Because of the underlying assumption of zero friction load between the tubes and the tubesheet, the weld must provide the IARC's ultimate structural restraint of the tube within the tubesheet.

Therefore, a limiting ligament size has also been determined for the tube-to-tubesheet weld and is discussed below.

Page 4

The proposed changes to the TS are as follows:

TS 5.5.9c currently states:

Provisions for SG tube repair criteria.

Tubes found by inservice inspection to contain flaws with a depth equal to or exceeding 40% of the nominal tube wall thickness shall be plugged.

The following alternate tube repair criteria may be applied as an alternative to the 40% depth based criteria:

1.

For the Unit 2 End of Cycle 15 Refueling Outage and Cycle 16 operation only, the 40%- depth based criterion does not apply to degradation identified in the portion of the tube below 17 inches from the top of the tubesheet.

If degradation is identified in the portion of the tube from the top of the tubesheet to 17 inches below the top of the tubesheet, the tube shall be removed from service.

If degradation is found in the portion of the tube below 17 inches from the top of the tubesheet, the tube does not require plugging.

TS 5.5.9c is being revised as follows (revisions are in bold type):

Provisions for SG tube repair criteria.

Tubes found by inservice inspection to contain flaws with a depth equal to or exceeding 40% of the nominal tube wall thickness shall be plugged.

The following SG tube alternate repair criteria shall be applied as an alternative to the 40% depth based criteria:

1.

For the Unit 2 End of Cycle 16 Refueling Outage and subsequent Cycle 17 operation only, tubes with flaws having a circumferential component less than or equal to 203 degrees found in the portion of the tube below 17 inches from the top of the tubesheet and above 1 inch from the bottom of the tubesheet do not require plugging.

Tubes with flaws having a circumferential component greater than 203 degrees found in the portion of the tube below 17 inches from the top of the tubesheet and above 1 inch from the bottom of the tubesheet shall be removed from service.

Page 5

Tubes with service-induced flaws located within the region from the top of the tubesheet to 17 inches below the top of the tubesheet shall be removed from service.

Tubes with service-induced axial cracks found in the portion of the tube below 17 inches from the top of the tubesheet do not require plugging.

When more than one flaw with circumferential components is 'found in the portion of the tube below 17 inches from the top of the tubesheet and above 1 inch from the bottom of the tubesheet with the total of the circumferential components greater than 203 degrees and an axial separation distance of less than 1 inch, then the tube shall be removed from service.

When the circumferential components of each of the flaws are added, it is acceptable to count the overlapped portions only once in the total of circumferential components.

When one or more flaws with circumferential components are found in the portion of the tube within 1 inch from the bottom of the tubesheet, and the total of the circumferential components found in the tube exceeds 94 degrees, then the tube shall be removed from service.

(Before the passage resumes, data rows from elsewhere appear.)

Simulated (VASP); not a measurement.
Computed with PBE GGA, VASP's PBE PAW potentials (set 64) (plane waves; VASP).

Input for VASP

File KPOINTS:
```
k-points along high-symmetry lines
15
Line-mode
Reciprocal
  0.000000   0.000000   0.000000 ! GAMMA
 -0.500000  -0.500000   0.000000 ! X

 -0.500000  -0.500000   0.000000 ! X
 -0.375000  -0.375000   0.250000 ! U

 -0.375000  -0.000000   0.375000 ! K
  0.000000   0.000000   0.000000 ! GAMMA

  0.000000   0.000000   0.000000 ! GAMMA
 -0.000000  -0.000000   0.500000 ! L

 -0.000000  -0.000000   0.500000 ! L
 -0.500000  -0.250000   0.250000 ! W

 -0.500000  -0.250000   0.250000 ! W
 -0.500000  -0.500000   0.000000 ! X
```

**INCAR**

When one or more flaws with circumferential components are found in the portion of the tube within 1 inch from the bottom of the tubesheet and within 1 inch axial separation distance of a flaw above 1 inch from the bottom of the tubesheet, and the total of the circumferential components found in the tube exceeds 94 degrees, then the tube shall be removed from service.

When the circumferential components of each of the flaws are added, it is acceptable to count the overlapped portions only once in the total of circumferential components.

TS 5.6.8 currently states:

A report shall be submitted within 180 days after the initial entry into MODE 4 following completion of the inspection.

The report shall include:

a.

The scope of inspections performed on each SG,

b.

Active degradation mechanisms found, Page 6

c.

Non-destructive examination techniques utilized for each degradation mechanism,

d.

Location, orientation (if linear), and measured sizes (if available) of service induced indications,

e.

Number of tubes plugged during the inspection outage for each active degradation mechanism,

f.

Total number and percentage of tubes plugged to date, and

g.

The results of condition monitoring, including the results of tube pulls and in-situ testing.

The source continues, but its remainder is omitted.